Belarus and Russia: Severe financial sanctions lead to immediate and severe impact on Russian economy
On Thursday 24 February, Russia launched a full-scale invasion of Ukraine and demanded the Ukrainian army to lay down its weapons. In the following hours, the EU, the US, the UK and Canada imposed several batteries of sanctions on Russia and Belarus, mainly targeting individuals and companies. These sanctions were already far-reaching, e.g. the decision to cut off the country’s biggest bank, Sberbank, from the US financial system. Moreover, on 26 February, the EU, the US, the UK and Canada unveiled their plan to impose even more severe financial sanctions on Russia. First of all, they announced plans to disconnect some Russian banks from the SWIFT global payment system. As a result of the announcement, the ECB already flagged Sberbank Europe AG, and its subsidiaries in Croatia and Slovenia are failing or likely to fail due to deposit outflows. Secondly, on 28 February, the US and the EU banned all transactions with the Russian Central Bank, thus blocking the Central Bank of Russia from using a large chunk of its foreign exchange reserves (e.g. to defend its currency) as these are mainly held overseas in the US, Germany, France, China, the UK, Austria and Japan. More sanctions on both Russia and Belarus are possible in the coming days.

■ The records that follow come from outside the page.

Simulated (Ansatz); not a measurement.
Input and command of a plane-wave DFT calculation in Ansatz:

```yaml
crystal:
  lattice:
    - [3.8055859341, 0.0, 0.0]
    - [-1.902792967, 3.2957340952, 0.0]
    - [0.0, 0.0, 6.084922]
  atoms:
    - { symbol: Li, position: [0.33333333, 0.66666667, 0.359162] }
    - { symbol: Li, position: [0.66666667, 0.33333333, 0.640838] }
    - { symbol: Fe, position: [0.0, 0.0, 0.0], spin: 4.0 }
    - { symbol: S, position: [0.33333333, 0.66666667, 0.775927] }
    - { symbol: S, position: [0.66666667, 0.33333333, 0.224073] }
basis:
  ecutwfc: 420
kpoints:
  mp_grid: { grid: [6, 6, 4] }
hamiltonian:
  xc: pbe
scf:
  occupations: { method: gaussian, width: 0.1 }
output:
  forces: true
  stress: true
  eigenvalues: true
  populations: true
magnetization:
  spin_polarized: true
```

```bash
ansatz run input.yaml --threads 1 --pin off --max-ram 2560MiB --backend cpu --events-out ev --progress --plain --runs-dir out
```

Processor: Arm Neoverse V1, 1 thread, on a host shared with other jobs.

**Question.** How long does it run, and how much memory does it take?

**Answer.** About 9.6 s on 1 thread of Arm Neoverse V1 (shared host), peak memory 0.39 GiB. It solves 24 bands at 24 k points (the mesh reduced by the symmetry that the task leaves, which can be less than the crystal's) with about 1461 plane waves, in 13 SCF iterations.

The sanctions announced and set up last weekend can be seen as some of the most severe sanctions the West could possibly deploy. Ejecting some banks from SWIFT (at this point, these banks are still to be named) will have a significant impact on cross-border payments from Russia. SWIFT, or the Society for Worldwide Interbank Financial Telecommunications, is a secure messaging platform used worldwide for cross-border payments. Other secure messaging platforms do exist, as Russia for example began to create its own Financial Communications System (SPFS) in response to the introduction of sanctions in 2014. However, such other messaging platforms have limited reach outside the country that created the platform. As a result, cross-border payments involving the Russian banks targeted by the sanctions will be extremely difficult. Hence, a large number of Russian companies might not be able to make cross-border payments even if their transactions do not involve specifically targeted entities.
The Russian economy is clearly hit hard by the sanctions. The Russian rouble has tumbled (as shown in graph 1) while interest rates showed a sharp hike from 9.5% to 20%. Many international companies are also disinvesting in the country. Higher inflation (8.8% in January 2022 y-o-y), significant supply chain disruptions, shortages of goods (especially high-tech goods) and of foreign exchange are in the cards. The Kremlin introduced capital controls to shore up foreign exchange revenues. According to international press reports, those controls ban Russians from transferring foreign currency abroad or from servicing loans in foreign currency outside the country from 1 March. The Kremlin also ordered Russian exporters to sell 80% of their foreign currency revenues dating back to 1 January in an effort to help offset the rouble’s sharp decline. However, the exact legislation is yet to be clarified and confirmed.
In this context, Credendo has decided to downgrade Russia’s short-term political risk rating to category 7/7. Moreover, Russia’s medium- to long-term political risk rating was downgraded to category 7/7. Furthermore, the business environment risk (category (E/G), political violence risk (4/7) and expropriation risk (5/7) are under pressure.
Given that part of the Russian troops launched Ukraine’s invasion from Belarus, and considering Putin’s decision to put nuclear forces on high alert (possibly moving nuclear weapons to Belarus), Belarus – a key ally of Russia – is likely to be targeted by additional sanctions from the West. Moreover, Belarus has no access to international markets and relies on Russia as a main source of funding, which will be heavily impacted by the above-mentioned sanctions. Hence, the short-term political risk of Belarus has been downgraded to category 7/7. Furthermore, Belarus’ medium- to long-term political risk rating has been downgraded to category 7/7, while political violence risk (currently in 4/7) is under pressure as well.